NASA Will Need Steady Hands This Week As They Relocate Module Aboard ISS
International Space Station

It’s going to be a busy week aboard the ISS. On Wednesday, NASA plans to detach the large Permanent Multipurpose Module from the Unity module and move it to the Tranquility module.

This move is part of ongoing work to create docking ports for U.S. commercial spacecraft – which are currently being developed at Boeing and SpaceX. Starting in 2017, Boeing and SpaceX will ferry astronauts from U.S. soil to the International Space Station. It will end NASA’s reliance on Russia to get astronauts to the station.

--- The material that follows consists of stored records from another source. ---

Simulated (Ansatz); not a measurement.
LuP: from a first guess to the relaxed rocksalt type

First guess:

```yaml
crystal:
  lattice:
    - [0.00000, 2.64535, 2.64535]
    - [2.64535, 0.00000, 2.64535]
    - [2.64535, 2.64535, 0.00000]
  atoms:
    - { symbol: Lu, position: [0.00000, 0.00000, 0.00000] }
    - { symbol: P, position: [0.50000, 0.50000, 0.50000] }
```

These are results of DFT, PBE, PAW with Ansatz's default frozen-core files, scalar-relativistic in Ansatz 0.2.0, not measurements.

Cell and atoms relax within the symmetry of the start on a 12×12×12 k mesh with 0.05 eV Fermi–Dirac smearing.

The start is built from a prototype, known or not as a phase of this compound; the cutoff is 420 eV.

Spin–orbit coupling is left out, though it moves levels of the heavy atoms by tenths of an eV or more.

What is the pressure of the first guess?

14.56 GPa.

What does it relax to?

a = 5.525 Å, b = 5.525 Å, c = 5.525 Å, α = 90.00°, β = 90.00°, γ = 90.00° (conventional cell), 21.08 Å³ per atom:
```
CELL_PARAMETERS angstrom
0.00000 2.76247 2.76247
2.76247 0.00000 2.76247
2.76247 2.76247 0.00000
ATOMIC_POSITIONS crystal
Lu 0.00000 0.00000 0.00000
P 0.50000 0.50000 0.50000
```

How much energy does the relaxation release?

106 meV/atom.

The move will also help NASA save some money. Right now, NASA pays Russia $70.7 million per seat.

NASA released an animation showing what Wednesday’s relocation will look like.

Robotics flight controllers at Mission Control in Houston will detach the module. You think there will be a few sweaty palms at Mission Control on Wednesday?

Moving a piece of the space station with a robotic arm as you travel at 17,000 mph? No pressure.

ISS module relocation

NASA astronauts Terry Virts and Scott Kelly will supervise the move of the module. The pair will batten down the hatch on Tuesday and will reopen it at its new location on Thursday.

Wednesday’s relocation is just another part of the overall mission to prep the station for U.S. commercial spacecraft. The most important part of this mission will happen later this year. A SpaceX cargo ship will deliver a pair of International Docking Adapters to the ISS. Without these adapters, a spacecraft would not be able to equalize internal pressure with the ISS.

SpaceX tests abort system for its manned dragon spacecraft

Earlier this month, SpaceX tested the abort system for its Crew Dragon spacecraft.

On Friday, the company released a POV video of the abort test.

This system will be able to save astronauts in case of an emergency at the launch pad or on the way to orbit.

The spacecraft also carried a test dummy armed with a variety of sensors to see how astronauts would have fared.

“Had humans been on board today, they would have been in great shape,” according to SpaceX.